Stewartson, Keith

(1925-1983), mathematician

by Norman Riley

© Oxford University Press 2004 All rights reserved

Stewartson, Keith (1925-1983), mathematician, was born on 20 September 1925 in Barnsley, Yorkshire, the youngest of three children (two boys and a girl) of George Chalmers Stewartson, master baker, and his wife, Mabel. Following the family's move to Billingham, co. Durham, he was educated at Stockton secondary school (1936-42), from where he won a state scholarship and Kitchener memorial scholarship to St Catharine's College, Cambridge. In two years (1942-4) he completed the requirements for a first-class degree in mathematics and was awarded the Drury Jones prize. War service with the Ministry of Aircraft Production took him to first the gunnery range at Orfordness, Suffolk, and then the Guided Projectiles Establishment at Westcott; there his interest in applied mathematics was confirmed, and he received his first introduction to the problems of compressible fluid flow.

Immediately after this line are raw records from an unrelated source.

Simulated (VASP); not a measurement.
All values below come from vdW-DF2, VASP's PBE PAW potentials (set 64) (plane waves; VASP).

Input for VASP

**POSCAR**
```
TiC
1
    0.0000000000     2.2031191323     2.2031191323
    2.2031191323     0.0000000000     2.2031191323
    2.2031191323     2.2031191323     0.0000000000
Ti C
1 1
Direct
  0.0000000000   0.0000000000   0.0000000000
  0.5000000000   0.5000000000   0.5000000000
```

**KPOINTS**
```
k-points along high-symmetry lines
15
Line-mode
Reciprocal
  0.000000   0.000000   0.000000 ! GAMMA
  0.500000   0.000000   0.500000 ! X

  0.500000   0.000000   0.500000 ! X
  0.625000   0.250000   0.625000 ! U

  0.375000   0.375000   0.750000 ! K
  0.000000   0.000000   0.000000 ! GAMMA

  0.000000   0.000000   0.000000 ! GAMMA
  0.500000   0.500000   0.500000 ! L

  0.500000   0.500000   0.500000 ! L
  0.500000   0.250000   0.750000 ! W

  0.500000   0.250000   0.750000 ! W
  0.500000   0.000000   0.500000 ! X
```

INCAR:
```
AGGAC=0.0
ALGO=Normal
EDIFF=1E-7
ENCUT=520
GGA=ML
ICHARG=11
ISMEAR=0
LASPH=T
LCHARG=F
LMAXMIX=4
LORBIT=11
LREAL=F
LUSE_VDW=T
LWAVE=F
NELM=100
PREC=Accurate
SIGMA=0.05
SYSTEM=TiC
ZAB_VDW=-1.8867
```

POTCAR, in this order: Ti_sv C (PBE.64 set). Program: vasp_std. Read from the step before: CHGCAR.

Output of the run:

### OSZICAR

In 1946 Stewartson returned to Cambridge, and in a three-year period of postgraduate work completed part three of the mathematical tripos, with distinction, and a PhD (1949) under the supervision of Professor Leslie Howarth, an authority on fluid dynamics. During this period Stewartson was awarded the Mayhew prize and a Rayleigh prize. In 1949 he was appointed as lecturer at Bristol University, with promotion to reader in 1954. While at Bristol he transformed the fortunes of the university boat club as coach. On 5 September 1953 he married (Elizabeth) Jean Forrester, a schoolteacher; they had three children, two boys and a girl. In 1958 Stewartson accepted the invitation of the University of Durham to take its newly created chair of applied mathematics. During his time there he played a major role in the creation, in 1964, of the Institute of Mathematics and its Applications, and was one of its first vice-presidents. In that year he was appointed as Goldsmid professor of applied mathematics at University College, London, in succession to W. R. Dean. He was elected FRS in 1965.

Stewartson's early research work was concerned with the theory of boundary layers, a topic in fluid dynamics which relates to the layers of a fluid that are immediately adjacent to a solid boundary, though this description is less applicable to his own contributions, some of which involved the extension of boundary-layer theory to the layers which may appear in the midst of a (rotating) fluid without the presence of a solid boundary. His first research paper (1949) concerned the correlation between incompressible and compressible boundary-layer flows, and boundary-layer theory can be traced as a continuous, but not exclusive, thread in his research. Boundary layers are thin regions in which viscous effects, negligible elsewhere in the flow when viscosity is small, are important. Aeronautics in the Second World War stimulated their study, and in this aerodynamic context Stewartson made seminal contributions to the understanding of flow separation, in both the incompressible and in the high-speed compressible situations that can prove so catastrophic. The concept of multi-structured boundary layers which emerged from his studies was to breathe new life into the subject.

In work which he carried out from the 1950s onward Stewartson made important contributions to the study of rotating fluids and to magnetohydrodynamics, extending his analysis from the motion of bodies in a rotating fluid to the motion of bodies in a conducting fluid subject to a magnetic field. His analysis helped explain the nature of the 'upstream wakes' that form ahead of an obstacle in a flow parallel to the rotation vector, or to the applied magnetic field. In both areas his major contributions were associated with boundary layers; in the case of rotating fluids the new types of boundary layer that he introduced became known as 'Stewartson layers'. These two areas of research merged in a geophysical context, where he contributed to an understanding of the effect of lunar-solar precession on fluid motions in the earth's liquid core, of the westward drift of the earth's magnetic field, and of the types of motion in the core that can contribute to the dynamo effect responsible for the earth's magnetic field. An area distinct from those above, which occupied much of his last decade, is stability theory. Laminar flows lose stability to the little-understood turbulent state. Stewartson demonstrated that in plane parallel flow the evolution of a small disturbance may terminate in a 'burst' at a particular location. The same methods were employed to study the stability of stratified shear flows.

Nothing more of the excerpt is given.